In the case of Pope et al. v. Pope et al. 40 Miss. 516, Pope had executed a deed of trust to certain real and personal property, to secure antecedent debts due by him to D. B. Nabors & Co. It was insisted, on behalf of Nabors & Co., that they must be considered as purchasers for valuable consideration. But the court said, they do not occupy that attitude because it was not an absolute conveyance, but a mere security for a pre-existing debt. In such case, it is settled that a party does not come within the exception of the statute of frauds in favor of bona fide purchasers. And this doctrine is re-affirmed in the case of McCloud v. First National Bank, 42 Miss. 112.

In Pack v. Harney, 4 S. & M. 255, the court say: “ The statute protects a bona fide purchaser, because he jiarts with his money under the belief that he is getting a title uncontaminated with fraud. But the creditor parts with nothing. The giving of the deed of trust does not extinguish his debt, nor did he contract on the faith of such security. He is not a purchaser, nor does he part with his money for an interest in the land.”

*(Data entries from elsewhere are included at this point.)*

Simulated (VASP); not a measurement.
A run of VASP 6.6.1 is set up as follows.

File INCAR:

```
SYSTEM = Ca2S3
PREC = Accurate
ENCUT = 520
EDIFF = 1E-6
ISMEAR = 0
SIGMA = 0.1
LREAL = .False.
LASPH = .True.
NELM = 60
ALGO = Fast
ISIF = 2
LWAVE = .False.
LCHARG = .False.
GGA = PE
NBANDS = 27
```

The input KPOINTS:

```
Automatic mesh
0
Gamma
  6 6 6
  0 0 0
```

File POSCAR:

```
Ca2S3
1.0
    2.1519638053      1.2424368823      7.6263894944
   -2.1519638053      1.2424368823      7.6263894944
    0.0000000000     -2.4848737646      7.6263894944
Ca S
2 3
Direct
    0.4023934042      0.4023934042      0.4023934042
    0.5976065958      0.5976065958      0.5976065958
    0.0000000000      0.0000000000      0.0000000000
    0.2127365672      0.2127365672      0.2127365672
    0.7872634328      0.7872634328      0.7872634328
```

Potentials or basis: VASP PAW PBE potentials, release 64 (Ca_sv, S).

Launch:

In the case of Perkins v. Swank, 43 Miss. 360, this court, in reviewing the case of Pope v. Pope, remark that, so far as the court declares that a deed in trust or mortgage, executed to secure a ]ire-existing debt, does not make the mortgagee a purchaser for value, so as to avail of the statute, we think is in accord and harmony with the authorities.

Mr. Chancellor Walworth, in the case of Dickerson v. Tillinghast, 4 Paige, 215, held that a transfer to a grantee in payment of a pre-existing debt, without giving up any security or divesting himself of any right, or placing himself in a worse situation than he was in before, of an estate upon which there was a prior unrecorded mortgage of which the grantee had no notice, did not make him a purchaser, in the sense of the rule, for a valuable consideration; but that there must he some new consideration in order to entitle him to a preference over the prior mortgagee.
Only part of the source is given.